Carolina Wrens: 7×10-inch Transparent Watercolor and Time-lapse Video

Carolina Wrens (7x10 in Transparent Watercolor on Arches 140lb HP Paper)
Carolina Wrens (7×10-inch Transparent Watercolor on Arches 140lb HP Paper)
Carolina Wrens (3.5 x5 inch detail from 7x10 in Transparent Watercolor original)
Carolina Wrens (3.5 x5-inch detail from 7×10-inch Transparent Watercolor original)
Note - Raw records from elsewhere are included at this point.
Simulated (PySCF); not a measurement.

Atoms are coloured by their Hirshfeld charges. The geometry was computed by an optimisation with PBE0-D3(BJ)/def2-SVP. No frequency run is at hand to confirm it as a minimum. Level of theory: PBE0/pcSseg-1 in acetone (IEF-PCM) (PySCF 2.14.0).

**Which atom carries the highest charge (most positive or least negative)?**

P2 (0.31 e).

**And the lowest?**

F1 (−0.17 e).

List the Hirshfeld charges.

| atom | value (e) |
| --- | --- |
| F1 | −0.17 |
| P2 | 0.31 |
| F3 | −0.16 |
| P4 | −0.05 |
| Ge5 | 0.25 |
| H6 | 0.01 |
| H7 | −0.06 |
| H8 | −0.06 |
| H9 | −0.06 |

Carolina Wrens are fun little birds. They seem to be clever. My office and studio are in the basement of our house. It’s a nice space with one drawback: I have a only a small window well for natural light. I suppose the benefit is that I’m not staring out the window all day instead of working. I can easily lose an hour looking through a window. Well, the Carolina Wrens occasionally pop into the window well to hunt for insects and spiders. Their visits increase dramatically in the winter, when food is scarce and they get the added benefit of some heat from the house and shelter from the wind. As a matter of fact, one just appeared while I was writing this. At only 7° F, today is a cold one. If I put a suet cake in the window well, they’d probably never leave! In the past I’ve been tempted to put some freeze-dried mealworms out there to keep them going on the coldest winter days. Carolina Wrens are especially hard hit when temperatures drop.

I got the reference photos for this painting using a 400mm lens from the kitchen window. The wrens stop in to visit the suet feeders and for occasional forays to the seed feeders. They investigate everything.

My photos had plain blurry green backgrounds. While pretty for a photo, this can result in a “Bird-on-a-Stick” painting that can be dull. I wanted to paint a pair of wrens, but compositionally, items are best painted in odd numbers. Bird duos occur naturally in nature but make for a design no-no. Their pairing in a painting can lead to the dreaded “dumbbell” composition, which keeps your eyes ping-ponging between two items. To counter this I usually try to bring in other elements that will help move a viewer’s eye around the page. In this case that meant imagining an entirely new background and setting for the wrens.

I tried to arrange branches with lots of diagonals running parallel to the birds’ poses. In theory this adds more movement and energy to the painting. I also wanted to strictly control what the background was doing relative to the birds and branches. This meant having the background decrease in contrast and detail with distance. At the same time my hope was to have the warm brown tones of the birds against cooler colors so they’d really pop off the page. It’s challenging to strike the right balance between getting a good clear image while still having the bird work well in its natural environment.

Struggling with this painting’s composition got me thinking. When I was in art school various popular artists were routinely trashed by students and teachers alike. It was a little too early for Tomas Kinkaid to (deservedly) receive the full wrath of the art school glitterati, so Normal Rockwell was raked over the coals regularly. Although I can’t think of anything positive to say about Kincaid, I was familiar with some of Rockwell’s work and never understood the rage it engendered. Years later I got a few books out of the library on Rockwell to see if the vicious remarks were deserved. While some of his compositions were much more complex than others, the art was always well rendered. I suppose the first strike against Rockwell in the art school setting was that he was an excellent draftsman and was realistic. “Back in my day” art schools seemed to focus on abstract expressionism. Any applied and representation art was considered lowly, unimaginative and derivative. There are a lot of illustrators who get thrown under the bus because of this.

The art school folks dismissed Rockwell’s work, complaining that he painted many popular scenes of average life. So what? Plenty of great artists like Bruegel the Elder, Hopper, Vermeer and others have been genre painters but were celebrated for it rather than being condemned. Rockwell used photos for reference, but so did Vermeer… essentially. Critics also complained that his work evoked the emotional response of the viewer. There is some hypocrisy there, since so many of the avant-garde like Serrano seem to want to have us have a visceral response to their work. Perhaps Rockwell was too patriotic and optimistic for them? I can’t claim to know what they are thinking.

The thing that totally won me over for Rockwell was how well he composed, prompting your eye to move around the page in many of his paintings. Everything in the images works together to this end. That doesn’t happen by accident. It takes a lot of skill, effort and experimentation. In my option many of his works were fantastically designed. If his work is bad… then I hope mine is as bad as his someday!